Rabbi Levi Yitzchok, the Berdichiver Rebbe, said that Joseph did not make himself known at this point because he did not want his brothers to experience the anguish that is the lot of those who have to confront the tragic error of their ways. Although Joseph had undergone much suffering because of his brethren, now that he had the upper hand, he was careful not to bring shame upon them. A lesser person would have seized the opportunity to tell it like it is, to inflict some of the hurt that he had experienced on those who had hurt him. But Yosef was Tzaddik. He went out of his way to shield his brethren from pain and embarrassment. When Joseph did reveal his identity (which we find in next week’s parsha), he assures his brothers that all that had transpired was for the good, directed by G-d Himself. Therefore, they should not agonize or blame themselves in any way, for it was all basherte–meant to be.
We can all learn from the example of Joseph. There are of course people who will argue that they are not on the level of Joseph–they cannot forgive the hurts that were inflicted upon them. To be sure, none of us are on the level of Joseph, but we can certainly try to emulate him–and to help us along the way, let’s try to weigh the benefits of forgiveness versus the benefits of harboring anger.

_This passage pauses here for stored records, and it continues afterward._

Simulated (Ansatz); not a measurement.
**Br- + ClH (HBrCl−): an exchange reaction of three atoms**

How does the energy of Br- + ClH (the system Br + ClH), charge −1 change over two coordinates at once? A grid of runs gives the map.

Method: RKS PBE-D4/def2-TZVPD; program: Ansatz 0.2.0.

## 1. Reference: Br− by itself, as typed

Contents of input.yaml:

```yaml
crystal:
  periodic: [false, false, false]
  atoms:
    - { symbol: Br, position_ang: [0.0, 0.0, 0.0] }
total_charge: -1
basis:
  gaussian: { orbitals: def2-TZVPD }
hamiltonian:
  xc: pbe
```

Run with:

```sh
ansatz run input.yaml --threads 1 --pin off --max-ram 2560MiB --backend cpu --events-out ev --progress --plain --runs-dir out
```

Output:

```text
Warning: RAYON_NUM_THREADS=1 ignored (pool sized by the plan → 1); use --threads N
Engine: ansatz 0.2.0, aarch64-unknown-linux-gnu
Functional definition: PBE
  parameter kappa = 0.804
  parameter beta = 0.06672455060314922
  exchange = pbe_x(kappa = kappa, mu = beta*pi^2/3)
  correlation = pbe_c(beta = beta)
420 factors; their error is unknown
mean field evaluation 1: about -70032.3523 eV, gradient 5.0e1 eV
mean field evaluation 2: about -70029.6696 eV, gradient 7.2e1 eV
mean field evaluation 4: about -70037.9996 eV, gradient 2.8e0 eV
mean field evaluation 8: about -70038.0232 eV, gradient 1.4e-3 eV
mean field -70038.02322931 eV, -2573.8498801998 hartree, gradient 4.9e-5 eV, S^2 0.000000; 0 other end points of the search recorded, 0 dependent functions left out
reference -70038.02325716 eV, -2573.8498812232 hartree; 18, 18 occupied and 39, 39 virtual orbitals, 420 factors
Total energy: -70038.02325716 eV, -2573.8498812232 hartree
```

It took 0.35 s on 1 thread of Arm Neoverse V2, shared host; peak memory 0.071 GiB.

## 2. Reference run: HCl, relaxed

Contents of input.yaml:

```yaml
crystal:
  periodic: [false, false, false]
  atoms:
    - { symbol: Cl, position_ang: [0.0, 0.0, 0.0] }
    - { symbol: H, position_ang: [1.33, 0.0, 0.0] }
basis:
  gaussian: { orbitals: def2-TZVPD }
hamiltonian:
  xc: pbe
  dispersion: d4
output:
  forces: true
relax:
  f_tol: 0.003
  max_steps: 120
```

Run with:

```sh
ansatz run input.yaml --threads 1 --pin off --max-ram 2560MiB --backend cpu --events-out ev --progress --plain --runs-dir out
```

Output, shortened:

Anger begets more anger–the war continues until the anger consumes us and literally chews us up. On the other hand, through peace, we gain inner serenity. We acquire new friends and our family circle expands. But best of all, if G-d sees that we forgive each other, then G-d will forgive us as well, so let’s try to follow in the path of Joseph. It’s the high road of forgiveness that befits our Jewish people.